In some rhymes of his later years, when Count Nerli was painting his portrait, Louis wrote:

"Oh, will he paint me the way I like, and as bonny as a girlie,
Or will he make me an ugly tyke; and be d—— to Mr. Nerli?"

When first we met, he really was "as bonny as a girlie"; with his oval face, his flushed cheeks, his brown eyes, large and radiant, and his hair of a length more romantic than conventional. He wore a wide blue cloak, with a grace which hovered between that of an Italian poet and an early pirate.

It was impossible not to discover, in a short conversation, that he was very clever, but, as a girl said once of her first meeting with another girl, "We looked at each other with horny eyes of disapproval." I thought that he was affecting the poet, and in me he found a donnish affectation of the British sportsman. He said later that I complained, concerning Monsieur Paul de St. Victor, that he was "no sportsman," though his style was effulgent.

We seldom met again, unhappily, for I was then with a family in whose company he would have been happy: all young, all kind, simple, and beautiful, and all doomed. Stevenson was then seriously ill, certainly a short walk fatigued him.

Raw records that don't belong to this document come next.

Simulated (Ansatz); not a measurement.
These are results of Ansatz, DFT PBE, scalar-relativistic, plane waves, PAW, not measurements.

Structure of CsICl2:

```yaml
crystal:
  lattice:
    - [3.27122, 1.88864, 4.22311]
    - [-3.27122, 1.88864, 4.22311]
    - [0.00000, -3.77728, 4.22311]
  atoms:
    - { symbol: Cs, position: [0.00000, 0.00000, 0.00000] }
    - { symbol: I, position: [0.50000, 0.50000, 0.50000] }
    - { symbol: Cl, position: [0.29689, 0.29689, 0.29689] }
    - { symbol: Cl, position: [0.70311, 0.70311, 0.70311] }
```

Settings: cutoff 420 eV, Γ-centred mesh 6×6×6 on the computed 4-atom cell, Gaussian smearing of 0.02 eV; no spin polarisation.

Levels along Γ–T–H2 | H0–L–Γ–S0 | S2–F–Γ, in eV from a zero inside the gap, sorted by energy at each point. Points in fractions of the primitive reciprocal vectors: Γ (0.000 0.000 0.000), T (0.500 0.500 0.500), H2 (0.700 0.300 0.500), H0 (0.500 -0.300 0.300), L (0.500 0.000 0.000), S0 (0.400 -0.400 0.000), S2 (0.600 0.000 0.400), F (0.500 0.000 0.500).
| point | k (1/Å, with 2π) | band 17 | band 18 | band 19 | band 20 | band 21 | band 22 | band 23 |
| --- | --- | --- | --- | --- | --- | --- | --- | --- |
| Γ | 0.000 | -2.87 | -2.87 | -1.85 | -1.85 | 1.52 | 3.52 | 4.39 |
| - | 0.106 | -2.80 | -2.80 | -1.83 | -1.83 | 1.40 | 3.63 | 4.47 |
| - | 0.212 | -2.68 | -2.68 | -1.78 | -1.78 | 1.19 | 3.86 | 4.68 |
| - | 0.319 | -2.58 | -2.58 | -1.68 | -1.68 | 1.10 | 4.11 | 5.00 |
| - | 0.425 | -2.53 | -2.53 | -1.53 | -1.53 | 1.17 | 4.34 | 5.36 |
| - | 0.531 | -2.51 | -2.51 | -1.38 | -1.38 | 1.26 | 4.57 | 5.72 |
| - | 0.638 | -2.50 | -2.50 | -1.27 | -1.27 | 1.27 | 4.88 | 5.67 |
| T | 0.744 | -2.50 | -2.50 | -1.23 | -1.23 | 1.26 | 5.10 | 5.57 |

The next news I had of him was in his essay, "Ordered South," concerning the emotions, apathies, and pleasures, on that then fairy coast, of a young man who thinks that his days are numbered. After reading this paper, I was absolutely convinced that, among the writers of our generation, Stevenson was first, like Eclipse, and the rest nowhere. There was nobody to be spoken of in his company as a writer. It was not his style alone—Pater's style had bewitched me in his first book—but it was the life that underlay the style of Stevenson.

He came home, and found peace at home, and a less inadequate allowance, and he put up a brazen plate, "R.L. Stevenson, Advocate," on the door in Heriot Row. But his practice was a jest. Some senior men sought his society, his old friends were with him; his articles were welcomed by Mr. Leslie Stephen in "The Cornhill Magazine," and were eagerly expected by a few. Directed by Mr. Stephen, he found Mr. Henley in the Edinburgh Infirmary, and that friendship began which was of such considerable influence in his life and work.

Mr. Henley's "maimed strength," his impeded vigour, even his blond upstanding hair and "beard all tangled," his uncomplaining fortitude under the most cruel trials, and the candid freshness of his conversation on men and books, won Stevenson's heart.

In London, Stevenson appeared now and again at the Savile Club, then tenanting a rather gloomy little house in Savile Row. The members were mostly connected with science, literature, journalism, and the stage, and Stevenson became intimate with many of them, especially with the staff and the sub-editor (in those days) of "The Saturday Review," Mr. Walter Pollock; and with Mr. Saintsbury, Mr. Traill, Mr. Charles Brookfield, Sir Walter Besant; a little later with Mr. Edmund Gosse, who was by much his favourite in this little society. In addition to the chaff of the "Saturday" reviewers, he enjoyed the talk of Prof. Robertson Smith, Prof. W. H. Clifford, and Prof. Fleeming Jenkin.

Stevenson never wrote, to my knowledge, in "The Saturday Review"; journalism never "set his genius." For one reason among many, his manner was by far too personal in those days of unsigned contributions. He needed money, he wished to be financially independent, but, in the Press, his independence could not be all that he desired. He did not wield the ready, punctual pen of him whom Lockhart most invidiously calls "the bronzed and mother-naked gentleman of the Press."